They’ve heard the amazing story told by Mary Magdalene, the first eyewitness…

Heard about the stone, rolled away – the tomb, empty – the grave clothes, empty and rolled up… Heard about angels in white, asking Mary “why are you weeping?”  Heard about the man who Mary first thinks must be the gardener – who, like the angels, asks, “Woman, why are you weeping? Whom are you looking for?”…

They’ve heard Mary tell how she recognized him, finally – alive! – as he called her name, and said, ‘go, tell the others – I’m ascending to my Father and your Father, my God and your God’…

The disciples have all heard the story. And they’re still afraid…

The powers-that-be of church and state have laid Jesus in the tomb… The disciples figure they may be next…
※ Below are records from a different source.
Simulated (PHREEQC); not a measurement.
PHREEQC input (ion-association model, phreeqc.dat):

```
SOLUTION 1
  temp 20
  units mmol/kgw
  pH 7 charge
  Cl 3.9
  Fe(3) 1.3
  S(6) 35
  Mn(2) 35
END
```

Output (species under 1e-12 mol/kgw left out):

But now Jesus passes through their locked doors, and greets them –  “Peace be with you.” Giving the same ordinary-greeting everyone in those days gave and received…every day…

Except now this everyday greeting – Peace be with you – is the voice of new life, risen from the dead… As Jesus shows disciples the marks of the nails imprinted in his hands – the mark of the spear that pierced his side… Still carrying the death of the world in his body of resurrection life.***

In the beginning was the Word,  and the Word was with God,

and the word was God. He was in the beginning with God.

All things came into being through him,

and without him not one thing came into being.

What has come into being in him was life–

and the life was the light of all people.

…And the Word became flesh and lived among us – and we have seen his glory – the glory as of a Father’s only Son, full of grace and truth….

These verses from the beginning of John’s gospel remind us – Jesus coming into the world is cosmic – effecting everyone – everything – everywhere. And the new creation in Christ is every bit as awesome – beautiful – and hard to get our heads around… as the first creation that sets everything in motion…

John’s gospel, from the beginning, tells us the mystery of God-in-human-flesh- living-among-us – changes everything. Now all the world’s sorrow and joy, pain and blessing, are all bound together in one body. Love’s body. Christ’s body.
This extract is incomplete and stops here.